On Tue, May 12, 2009 at 12:07 AM, Gordan Bobic <gordan@xxxxxxxxxx> wrote:
Liam Slusser wrote:It sounds like you are experiencing this known yet dangerous bug:
Even with manually fixing (adding or removing) the extended attributes i was never able to get Gluster to see the missing files. So i ended up writing a quick program that searched the raw bricks filesystem and then checked to make sure the file existed in the Gluster cluster and if it didn't it would tag the file. Once that job was done i shut down Gluster, moved all the missing files off the raw bricks into temp storage, and then i restarted Gluster and copied all the files back into each directory. That fixed the missing file problems.
Id still like to find out why Gluster would ignore certain files without the correct attributes. Even removing all the file attributes wouldn't fix the problem. I also tried manually coping a file into a brick which it still wouldn't find. It would be nice to be able to manual copy files into a brick, then set an extended attribute flag which would cause gluster to see the new file(s) and copy them to all bricks after a ls -alR was done. Or even better just do it automatically when new files without attributes are found in a brick.
http://gluster.org/docs/index.php/Understanding_AFR_Translator#Known_Issues
Quote:
Self-heal of a file that does not exist on the first subvolume:
If a file does not exist on the first subvolume but exists on some other subvolume, it will not show up in the output of 'ls'. This is because the replicate translator fetches the directory listing only from the first subvolume. Thus, the file that does not exist on the first subvolume is never seen and never healed. However, if you know the name of the file and do a 'stat' on the file or try to access it in any other way, the file will be properly healed and created on the first subvolume.

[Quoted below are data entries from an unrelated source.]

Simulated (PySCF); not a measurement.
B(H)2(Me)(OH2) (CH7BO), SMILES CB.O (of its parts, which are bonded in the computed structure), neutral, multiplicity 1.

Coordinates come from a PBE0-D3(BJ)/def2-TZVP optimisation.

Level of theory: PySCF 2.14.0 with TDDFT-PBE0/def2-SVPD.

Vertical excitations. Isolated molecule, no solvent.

So, either the directory listing should be fetched from the read-subvolume, or better, fetched from all nodes (but that gets slow). At least if it was fetched from the read-subvolume, you could run a cron job on each server that ls -laR, which would force the files into sync (since each server probably has itself as the read-subvolume, so the missing files will be found). But that's not how it seems to work at the moment.
Gordan
Interesting. Thanks for replying. Yeah this does sound like the bug. However i was not able to stat or access the file what-so-ever. It always replied with "file not found" and nothing in the logs. Could this be caused because the whole directory is missing on the first volume?
I do have a test cluster i setup to test new versions/configurations so i think i can reproduce this scenario - if it would be of any use to anybody...
thanks,
liam